Common Crawl - Blog - You can now build directly on Common Crawl from the browser

What on earth is CORS anyway?

CORS is a browser-only safety check. It stands for Cross-Origin Resource Sharing, and it’s an HTTP-header-based security mechanism which allows a server to indicate any origins (domain, scheme, or port) other than its own from which a browser should permit loading resources.

The data on our servers has always been reachable, but what CORS controls is basically just whether or not JavaScript running on someone else's web page is allowed to read the responses. Without the correct headers, the browser fetches the data and then refuses to hand it over to the page's code.

An animation showing a visualisation of two HTTP requests, one blocked, and one allowed.

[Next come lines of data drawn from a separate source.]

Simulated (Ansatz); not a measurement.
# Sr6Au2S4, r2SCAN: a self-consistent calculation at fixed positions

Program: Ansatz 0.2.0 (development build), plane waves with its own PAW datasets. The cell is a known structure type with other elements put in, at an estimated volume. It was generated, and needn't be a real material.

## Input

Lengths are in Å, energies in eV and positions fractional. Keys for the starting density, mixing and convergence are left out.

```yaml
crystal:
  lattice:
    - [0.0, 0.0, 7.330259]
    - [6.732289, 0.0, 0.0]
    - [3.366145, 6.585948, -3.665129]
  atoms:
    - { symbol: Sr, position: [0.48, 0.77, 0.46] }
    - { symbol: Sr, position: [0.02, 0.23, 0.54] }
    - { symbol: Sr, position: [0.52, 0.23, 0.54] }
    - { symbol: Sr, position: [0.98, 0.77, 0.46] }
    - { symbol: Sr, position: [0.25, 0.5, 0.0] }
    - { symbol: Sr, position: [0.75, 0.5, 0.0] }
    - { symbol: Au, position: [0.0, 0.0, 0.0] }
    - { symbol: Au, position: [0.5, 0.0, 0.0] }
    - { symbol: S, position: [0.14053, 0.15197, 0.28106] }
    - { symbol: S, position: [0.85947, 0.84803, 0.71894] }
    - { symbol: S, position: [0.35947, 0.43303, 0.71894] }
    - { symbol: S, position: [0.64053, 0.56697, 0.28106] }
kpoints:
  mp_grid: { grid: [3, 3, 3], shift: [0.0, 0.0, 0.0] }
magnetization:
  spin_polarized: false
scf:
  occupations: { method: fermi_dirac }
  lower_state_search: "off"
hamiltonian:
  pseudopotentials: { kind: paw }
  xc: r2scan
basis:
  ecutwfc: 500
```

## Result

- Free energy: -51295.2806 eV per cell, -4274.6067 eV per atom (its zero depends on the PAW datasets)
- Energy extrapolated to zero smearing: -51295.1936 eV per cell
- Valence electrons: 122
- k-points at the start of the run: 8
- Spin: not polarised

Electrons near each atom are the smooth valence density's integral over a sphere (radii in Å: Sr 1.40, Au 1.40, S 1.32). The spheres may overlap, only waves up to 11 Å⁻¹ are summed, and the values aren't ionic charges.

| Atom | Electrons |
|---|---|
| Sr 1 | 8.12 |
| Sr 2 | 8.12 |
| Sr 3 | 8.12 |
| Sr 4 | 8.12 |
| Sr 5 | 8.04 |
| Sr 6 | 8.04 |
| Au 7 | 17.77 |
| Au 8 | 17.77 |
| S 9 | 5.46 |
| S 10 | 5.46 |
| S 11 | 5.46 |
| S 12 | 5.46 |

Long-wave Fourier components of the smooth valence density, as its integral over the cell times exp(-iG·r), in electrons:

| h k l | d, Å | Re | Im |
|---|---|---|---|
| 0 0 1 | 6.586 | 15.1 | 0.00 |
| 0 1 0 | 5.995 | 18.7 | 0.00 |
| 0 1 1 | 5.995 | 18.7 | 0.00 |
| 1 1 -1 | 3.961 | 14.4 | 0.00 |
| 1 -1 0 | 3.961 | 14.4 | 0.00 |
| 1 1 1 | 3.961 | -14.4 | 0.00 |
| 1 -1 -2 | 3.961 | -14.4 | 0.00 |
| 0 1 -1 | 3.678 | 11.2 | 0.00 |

Same request, two outcomes. Without the right header the browser hides the response from your code. With it, the response goes through.

Again, things like curl, scripts, and servers don’t care about CORS. It's a protection for end users whose browsers might otherwise be tricked into reading data from sites they're logged into. Opening it up doesn’t expose anything new, it just lets browser code reach data that was always public.

What can you build?

A static HTML page can now do the full Common Crawl pipeline end-to-end:

// 1. Look up a URL in the CDX index const cdx = await fetch( 'https://index.commoncrawl.org/CC-MAIN-2026-17-index' + '?url=example.com&output=json&limit=1' ).then(r => r.text()); const { filename, offset, length } = JSON.parse(cdx.split('\n')[0]); // 2. Range-fetch just that record from the WARC, a few KB instead of ~1 GB const record = await fetch(`https://data.commoncrawl.org/${filename}`, { headers: { Range: `bytes=${offset}-${+offset + +length - 1}` } }).then(r => r.blob());

‍

That's enough to build historical snapshot viewers, diff tools, link-graph explorers, teaching demos, and bookmarklets, all as static sites with no infrastructure requirements. The world is your proverbial oyster.

The Columnar Index is even more fun. DuckDB-WASM does HTTP range reads over Apache Parquet, so you can run SQL against our index from a browser:

SELECT url, fetch_status FROM 'https://data.commoncrawl.org/cc-index/table/cc-main/warc/' || 'crawl=CC-MAIN-2026-17/subset=warc/part-00000-...c000.gz.parquet' WHERE url_host_registered_domain = 'example.com' LIMIT 100;

‍

This DecompressionStream and DuckDB-WASM stuff works in pretty much any browser updated within the last 2 to 3 years. So Chrome, Edge, Firefox, Safari, and all the Chromium-based browsers (Brave, Arc, Opera, Vivaldi, etc.) since around mid-2023.

A note on the index server

Please be aware, index.commoncrawl.org is rate-limited, and those limits are strict. With CORS open, you'll hit them more visibly than before, because every user's browser now counts as its own client.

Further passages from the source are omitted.